My Barbarian, “The Mother”, performance at Susanne Vielmetter Los Angeles Projects, 2013 My Barbarian, “The Mother”, performance at Susanne Vielmetter Los Angeles Projects, 2013

“If the mothers are revolutionized, there is nothing left to revolutionize.”

—Walter Benjamin, “A Family Drama in the Epic Theatre”

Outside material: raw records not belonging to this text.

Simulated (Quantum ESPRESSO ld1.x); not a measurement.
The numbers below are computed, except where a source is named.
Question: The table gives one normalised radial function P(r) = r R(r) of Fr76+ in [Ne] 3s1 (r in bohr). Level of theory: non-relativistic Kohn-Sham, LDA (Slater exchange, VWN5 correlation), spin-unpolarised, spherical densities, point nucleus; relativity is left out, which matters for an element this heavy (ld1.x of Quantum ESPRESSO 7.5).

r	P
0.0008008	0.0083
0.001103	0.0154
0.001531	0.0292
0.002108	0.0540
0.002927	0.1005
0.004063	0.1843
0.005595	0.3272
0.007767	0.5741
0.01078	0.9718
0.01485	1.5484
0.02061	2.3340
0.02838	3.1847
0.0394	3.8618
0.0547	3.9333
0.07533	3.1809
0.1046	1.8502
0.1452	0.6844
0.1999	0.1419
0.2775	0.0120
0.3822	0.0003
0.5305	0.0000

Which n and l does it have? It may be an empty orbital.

The American experimental art collective My Barbarian – composed of Malik Gaines, Jade Gordon, and Alexandro Segade – have worked together and in collaboration with other artists for more than ten years. Their practice combines musical theater and visual art, and they engage theatrical forms like Augusto Boal’s “Theater of the Oppressed” with a decidedly queer, campy vigor. In recent years they have produced installations and performances integrating subjects as diverse as biblical narrative, Greek drama, and contemporary Socialist Critique.

With their latest exhibition at Susanne Vielmetter Los Angeles Projects, My Barbarian presented a witty, intergenerational assemblage exploring the psychological and political resonances of the mother-child relationship. In a new video entitled “Universal Declaration of Infantile Anxiety Situations Reflected in the Creative Impulse” (2013) (also the exhibition’s title), Gaines, Gordon, and Segade perform a series of short episodes with their own mothers as well as with Mary Kelly and Eleanor Antin, two artists known separately since the late 1960s and early 1970s for their large-scale interdisciplinary works concerning feminism, history, and collective memory. The exhibition also included an installation of objects constructed for My Barbarian’s adaptation of Bertolt Brecht’s 1931 play, “The Mother”, which was performed twice in the gallery on the exhibition’s opening night.

For the show, My Barbarian created a densely textured, highly referential pastiche of material that addressed motherhood in general. In two episodes from the video, entitled “Mary” and “Eleanor”, Mary Kelly and Eleanor Antin don period costumes as the nineteenth century painter Mary Cassatt and Eleanor Roosevelt. Set in a psychoanalyst’s office, “Mary” has My ­Barbarian and Kelly/Cassatt performing a piano number about how the mother serves as a creative catalyst in subject formation. In “Eleanor”, Antin plays a magisterial Roosevelt at work drafting “The Universal Declaration of Human Rights” from a Depression-era woodshop. She composes on behalf of her brood of woodworkers (played by My Barbarian) and is spurred on by a cardboard cutout of a nameless robber baron, which she menaces with sharp objects between sentences.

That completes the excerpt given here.